Germany: Making refugees visible in population statistics
Between 2014 and June 2017, Germany admitted approximately 1.5 million asylum seekers, making it the most important destination for asylum seekers in the European region during this period. The large number of arrivals in a comparatively short amount of time placed a huge strain on established systems and structures, including administrative processes, accommodation capacity at reception centers, registration, the asylum procedure, and administrative courts. Against this background, a demand for more reliable data on the situation arose from German policymakers and the general public.
Increased attention helped to reveal a major data gap: while data on asylum applications and decisions were available from the Federal Office for Migration and Refugees, there was a lack of clarity on the total number of refugees and people in refugee-like situations in the country – stock and flow data needed to be more clearly distinguished.

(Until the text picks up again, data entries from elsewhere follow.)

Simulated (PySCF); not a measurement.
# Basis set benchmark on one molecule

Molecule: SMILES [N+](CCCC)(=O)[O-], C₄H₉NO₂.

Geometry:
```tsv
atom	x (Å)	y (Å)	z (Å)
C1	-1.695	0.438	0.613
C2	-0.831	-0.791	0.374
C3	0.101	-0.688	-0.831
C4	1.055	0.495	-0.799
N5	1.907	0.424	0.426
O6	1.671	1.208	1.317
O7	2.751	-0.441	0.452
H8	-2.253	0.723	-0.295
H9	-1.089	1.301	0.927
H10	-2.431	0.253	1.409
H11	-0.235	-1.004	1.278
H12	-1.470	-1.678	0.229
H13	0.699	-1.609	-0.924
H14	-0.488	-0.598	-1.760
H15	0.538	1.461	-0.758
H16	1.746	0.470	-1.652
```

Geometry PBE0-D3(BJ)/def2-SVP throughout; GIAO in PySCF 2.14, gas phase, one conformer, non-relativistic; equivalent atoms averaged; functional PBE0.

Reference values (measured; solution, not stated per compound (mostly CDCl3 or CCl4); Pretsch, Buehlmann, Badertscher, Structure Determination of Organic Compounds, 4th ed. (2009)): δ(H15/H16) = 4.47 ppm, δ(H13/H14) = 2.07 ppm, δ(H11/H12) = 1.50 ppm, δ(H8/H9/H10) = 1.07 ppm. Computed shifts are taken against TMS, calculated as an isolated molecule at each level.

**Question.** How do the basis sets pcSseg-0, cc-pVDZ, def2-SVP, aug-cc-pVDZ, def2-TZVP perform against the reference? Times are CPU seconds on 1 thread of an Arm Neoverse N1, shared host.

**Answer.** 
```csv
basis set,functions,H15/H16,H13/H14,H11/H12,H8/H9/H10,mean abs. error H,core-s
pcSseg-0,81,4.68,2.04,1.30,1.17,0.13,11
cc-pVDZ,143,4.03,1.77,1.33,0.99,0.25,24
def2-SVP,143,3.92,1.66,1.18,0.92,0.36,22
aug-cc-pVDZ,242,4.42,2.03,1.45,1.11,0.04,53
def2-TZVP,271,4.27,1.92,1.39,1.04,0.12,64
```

Clarifying the number of persons seeking humanitarian protection in Germany
Faced with this situation, the German Federal Statistical Office has explored ways to quantify the stock of foreigners present in Germany for humanitarian reasons. This resulted in the design of a new official statistic on people seeking humanitarian protection in Germany.
This new official statistic makes use of the administrative data from the Central Register of Foreigners (AZR). This register, managed by the Federal Office for Migration and Refugees – the competent registration authority -, contains information on all foreigners residing in Germany, as well as data on asylum procedures.
The Federal Statistical Office receives an annual extract from the Central Register in order to prepare and disseminate official statistics. Through the combination of information on residence permits and asylum- related decisions in the register, the Federal Statistical Office is able to determine the stock of refugees and people in refugee-like situations at a given point in time. Moreover, the data allows providing information on the basic demographics, citizenship, length of stay and legal protection status (including who qualifies as a refugee) of protection seekers in Germany. Furthermore, the statistic allows fine-grained regional disaggregation at the district-level.
The use of the international recommendations
In November 2017, when the draft of the International Recommendations on Refugee Statistics (IRRS) was still undergoing final consultations, the Federal Statistical Office already published the new statistic on people seeking humanitarian protection.
Nonetheless, the IRRS statistical framework has been guiding the Federal Statistical Office, which was also involved in compiling the draft later endorsed by the Statistical Commission. In this context, the IRRS were of practical use for aligning definitions whenever possible and transparently laying out deviations. For example, in the case of the definition of protection seekers with a refused protection status, the definition used by Germany differs from the one provided in IRRS. Importantly, such variations demonstrate how each country can adapt the recommendations to its own national context.
Thus, the IRRS have functioned as a reference point in Germany. This rendered it possible for the country to develop a comprehensive statistical framework tailored to its national context. The Federal Statistical Office has used the recommendations to determine the extent to which its approach to measuring the stock of persons seeking humanitarian protection corresponds to or deviates from the international standards.
In parallel, the recommendations have been an important advocacy tool, facilitating the Federal Statistical Office’s initiative to incorporate statistics on protection seekers as an integral part of population statistics in Germany.
Statistics on refugees and people in refugee-like situations in Germany have been strengthened through use of the international recommendations.
The process of incorporating refugees into population statistics heavily relies on the coordination mechanisms between Statistical Offices and the agencies responsible for producing the relevant administrative data. In Germany, the well-functioning collaboration between the Federal Office for Migration and Refugees and the Federal Statistical Office is a key factor, with the former not only providing the essential data but also working with the statisticians on how to interpret the data for their use in population statistics.
“It was an important step to get basic demographic statistics, but it should not be the end. That is why we are exploring new ways to measure refugee integration, inspired by the IRRS”.
Mr. Jan Eberle
Assistant head of the section responsible for statistics on people seeking humanitarian protection, German Federal Statistical Office
These efforts have also generated momentum for new initiatives in the country. The Federal Statistical Office is currently exploring new methodologies to measure the integration of refugees into society using data integration techniques, inspired from the IRRS. As highlighted by Jan Eberle, assistant head of the section responsible for statistics on people seeking humanitarian protection, “it was an important step to get basic demographic statistics, but it should not be the end”. Notably, measuring integration could help to inform targeted policies that improve the lives of refugees and refugee-like populations, and provide insights for other countries struggling with similar challenges.